Rival accounts of (singular) causation:
Many rival theories, such as acquaintance-based theories or the “Canberra plan” for causation, face the two problems.
Whether part of, or even all, causal relations are indeterministic is a contingent matter to be studied by theoretical physics.
Probabilistic version of counterfactual analysis: “C occurs, E has a certain chance (objective single-case probability) of occurring, and as it happens E does occur; but without C, E’s chance would have been less.”
Problem: Event A may raise the probability of event B without “causing” it (in the sense that we intuitively do not think A causes B in this case). It is hard to find a noncircular way to distinguish causal instances of probability-raising from non-causal ones (noncircular in the sense of not appealing to causal notions).

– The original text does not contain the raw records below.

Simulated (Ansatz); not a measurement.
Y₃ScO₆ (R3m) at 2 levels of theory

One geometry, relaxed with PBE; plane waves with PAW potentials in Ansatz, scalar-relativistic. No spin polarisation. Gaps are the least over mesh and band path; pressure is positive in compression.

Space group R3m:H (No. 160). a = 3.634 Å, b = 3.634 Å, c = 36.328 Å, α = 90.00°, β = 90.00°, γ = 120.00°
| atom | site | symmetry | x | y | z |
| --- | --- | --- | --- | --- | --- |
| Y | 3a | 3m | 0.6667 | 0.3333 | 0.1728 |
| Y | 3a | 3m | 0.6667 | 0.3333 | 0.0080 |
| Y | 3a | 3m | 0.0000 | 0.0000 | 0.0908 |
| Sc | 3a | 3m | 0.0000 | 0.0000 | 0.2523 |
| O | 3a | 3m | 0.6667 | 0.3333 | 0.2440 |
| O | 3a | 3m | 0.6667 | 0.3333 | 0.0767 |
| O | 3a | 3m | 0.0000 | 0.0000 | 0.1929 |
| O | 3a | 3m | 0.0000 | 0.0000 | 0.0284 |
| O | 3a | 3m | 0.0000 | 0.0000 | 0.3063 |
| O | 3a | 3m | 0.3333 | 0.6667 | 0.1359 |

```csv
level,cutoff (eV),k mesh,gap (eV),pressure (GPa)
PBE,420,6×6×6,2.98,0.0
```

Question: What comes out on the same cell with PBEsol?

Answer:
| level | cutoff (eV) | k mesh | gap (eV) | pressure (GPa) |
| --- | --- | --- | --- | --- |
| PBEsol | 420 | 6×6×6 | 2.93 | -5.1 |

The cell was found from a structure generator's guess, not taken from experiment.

One terrorist places an unreliable bomb—a genuinely indeterministic device—on Flight 13; another terrorist places an unreliable bomb on Flight 17. As it happens, the bomb on Flight 13 goes off and the bomb on Flight 17 doesn’t. The Age runs a headline: ‘‘Airline bomb disaster.’’ The headline would have been just the same if it had been the bomb on Flight 17 that went off, or if it had been both. So the bomb on Flight 17 raised the probability of the headline, but certainly didn’t cause it. We want to say that the raising that counts is the raising of the probability of the causal chain of events and absences whereby the effect was actually caused. Raising the probability of some unactualized alternative causal chain leading to the same effect doesn’t count. But it would be circular to say it that way within an analysis of causation.